I have returned to South Africa (again). She tends to get under one’s skin in strange ways that make her unforgettable, loveable and detestable in so many contradictory ways. I do have a viscous love-hate relationship with this strange land.

I came back after eight months absence and was feeling all enthralled and loving despite all the media reports of tribunals and other Stalinist controls. And after five days I experience KZN’s finest robbers in the garden. The dogs next door were barking and I was listening to them thinking “oh shut up already” but realised that they were at the back of the house and were not barking at someone on the street.

I had remarked to my partner “do the dogs always bark like that?” and (perhaps stupidly) gone to investigate the bottom of the property to see if I could see what had caused their strife. The property overlooks the neighbour’s and I hoped to be able to see into their garden, but instead found myself face to face with a totsi/crook however you wish to label him.

He was trying to steal a bicycle from next door and their dogs had discovered him so he was stuck between properties trying to pull the bicycle over after him. I froze in panic and yelled hey “WTF” (unabridged of course). He actually apologised and I yelled “go, get the f@$% out of here” and off he ran to my relief.

I was lucky. It was just after sunset, a time one feels safe and secure. We had our door open and were enjoying Durban’s weather. Now that security is ruined once again as it has so many times in the past (I have experienced robberies or people on the property trying to do so about nine times since 2002 when I had first come to Durban).

Crime is so pervasive and intrusive. And the experience of crime belies the crime statistics just released. I have only ever reported one crime to the police and was so bitterly disappointed with the Umbilo police station that I never did it again. Tonight as I write this, four neighbours have also had unknown person/persons in their gardens and none of us phoned the police. We all contacted private security forces to check gardens for more crooks and locked our doors. These incidents are all too common and never reported and therefore do not contribute to the overall crime statistics.

As a social scientist I learned to mistrust statistics as an often flawed and misused methodology and in this case they are misapplied and clearly misrepresentative of the real situation. If house breakings are up in KZN according to the police then how common are they? People in Durban do not even call the police any more when they are robbed unless they are claiming for insurance. The real number of break-ins is much higher.

So I am back for two months and happy to be here for so many reasons but there is that creeping resentment and anger as the bad starts to overwhelm the good in such a short period of time. As a foreign national I have the option to leave but how many people do not? And people should not have to feel unwelcome and fearful in their homes.

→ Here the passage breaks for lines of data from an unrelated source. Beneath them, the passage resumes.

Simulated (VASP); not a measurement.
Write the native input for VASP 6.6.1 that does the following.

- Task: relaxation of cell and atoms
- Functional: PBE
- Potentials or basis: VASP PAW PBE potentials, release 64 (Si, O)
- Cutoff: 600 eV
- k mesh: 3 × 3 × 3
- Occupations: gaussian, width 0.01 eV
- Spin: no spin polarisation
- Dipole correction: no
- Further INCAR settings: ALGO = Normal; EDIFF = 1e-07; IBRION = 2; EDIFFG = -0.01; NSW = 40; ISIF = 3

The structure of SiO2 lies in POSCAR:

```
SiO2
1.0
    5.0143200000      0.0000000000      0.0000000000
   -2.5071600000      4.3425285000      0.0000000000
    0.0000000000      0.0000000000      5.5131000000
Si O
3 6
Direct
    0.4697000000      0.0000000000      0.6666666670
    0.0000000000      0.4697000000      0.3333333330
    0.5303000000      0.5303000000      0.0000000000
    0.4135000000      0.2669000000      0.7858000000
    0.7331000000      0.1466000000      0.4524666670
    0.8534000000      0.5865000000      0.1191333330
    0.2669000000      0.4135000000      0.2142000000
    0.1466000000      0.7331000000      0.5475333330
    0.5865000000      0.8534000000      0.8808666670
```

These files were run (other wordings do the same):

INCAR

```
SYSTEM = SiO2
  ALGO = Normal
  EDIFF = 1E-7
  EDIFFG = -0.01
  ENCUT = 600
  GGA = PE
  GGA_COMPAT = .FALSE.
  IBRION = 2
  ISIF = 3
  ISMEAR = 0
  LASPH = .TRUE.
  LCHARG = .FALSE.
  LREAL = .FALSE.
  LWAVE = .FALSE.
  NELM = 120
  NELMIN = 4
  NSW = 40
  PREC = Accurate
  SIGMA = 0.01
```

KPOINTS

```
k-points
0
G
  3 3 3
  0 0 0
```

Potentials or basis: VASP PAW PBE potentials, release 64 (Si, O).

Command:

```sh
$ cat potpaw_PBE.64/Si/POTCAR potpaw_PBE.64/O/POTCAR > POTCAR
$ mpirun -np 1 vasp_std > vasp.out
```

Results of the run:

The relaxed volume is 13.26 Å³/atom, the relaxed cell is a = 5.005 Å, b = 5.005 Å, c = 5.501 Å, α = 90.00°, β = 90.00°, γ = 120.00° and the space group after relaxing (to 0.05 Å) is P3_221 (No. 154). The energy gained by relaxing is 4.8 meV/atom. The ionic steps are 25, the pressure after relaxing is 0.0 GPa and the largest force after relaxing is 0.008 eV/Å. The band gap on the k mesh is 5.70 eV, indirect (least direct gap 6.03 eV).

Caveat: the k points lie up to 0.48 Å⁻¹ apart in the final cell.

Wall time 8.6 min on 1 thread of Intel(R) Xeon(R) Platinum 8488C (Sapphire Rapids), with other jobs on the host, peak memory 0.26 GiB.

I just keep coming back despite sometimes feeling like I am leaving for good, but every chance I get I am back here exploring, working or relaxing. A Bushman friend once told me that once I got African sand in my shoes I would never really leave. He meant the Kalahari, but it seems he got it right for the continent as well. I have been back and forth to that wondrous place (the Kalahari) eight times now and I expect to go each year with few gaps here and there.

To be honest I am filled with nostalgia, a tinge of sadness and some happiness about being here. I worked it out that I have spent 23% of my life in South Africa and 29% of my life studying the history, people and politics of this tragic, wonderful country. I expect to always have a relationship with this land and its people. But my relationship will always be fraught as I will always be a critic of society and always want to see change for the better. I make for a lousy praisesinger.

For me South Africa is such a land of contrasts. Everything here is extreme: the weather, politics and social problems. And as I said I make a lousy praisesinger, so I will continue to study South Africa and will always point out flaws, mistakes and excesses by politicians etc. If we truly care about South Africa we need to be critical and demand change. We cannot accept mediocrity or failure as acceptable.

I sometimes get attacked for being a Canadian commenting on South Africa, which I find infuriating for a variety of reasons. If the world had accepted that logic then apartheid would be alive and well as nobody but South Africans would have been able to comment or act. The rest of the world needs to be allowed and even encouraged to critique and comment on the ills and failures of others. I also think that sometimes an outside perspective is needed and very insightful.

For all the good that keeps me coming back, the bad is downright awful. The violence that infuses South Africa spills over into everything. If this is not sorted out then the future is not that hopeful for far too many people.


  • I have returned to South Africa. I now teach Economic History and Development Studies at the University of KwaZulu-Natal. I am happy to be back after a couple years away. I had been teaching anthropology at a Canadian University, but Africa called and I returned.


Michael Francis

I have returned to South Africa. I now teach Economic History and Development Studies at the University of KwaZulu-Natal. I am happy to be back after a couple years away. I had been teaching anthropology...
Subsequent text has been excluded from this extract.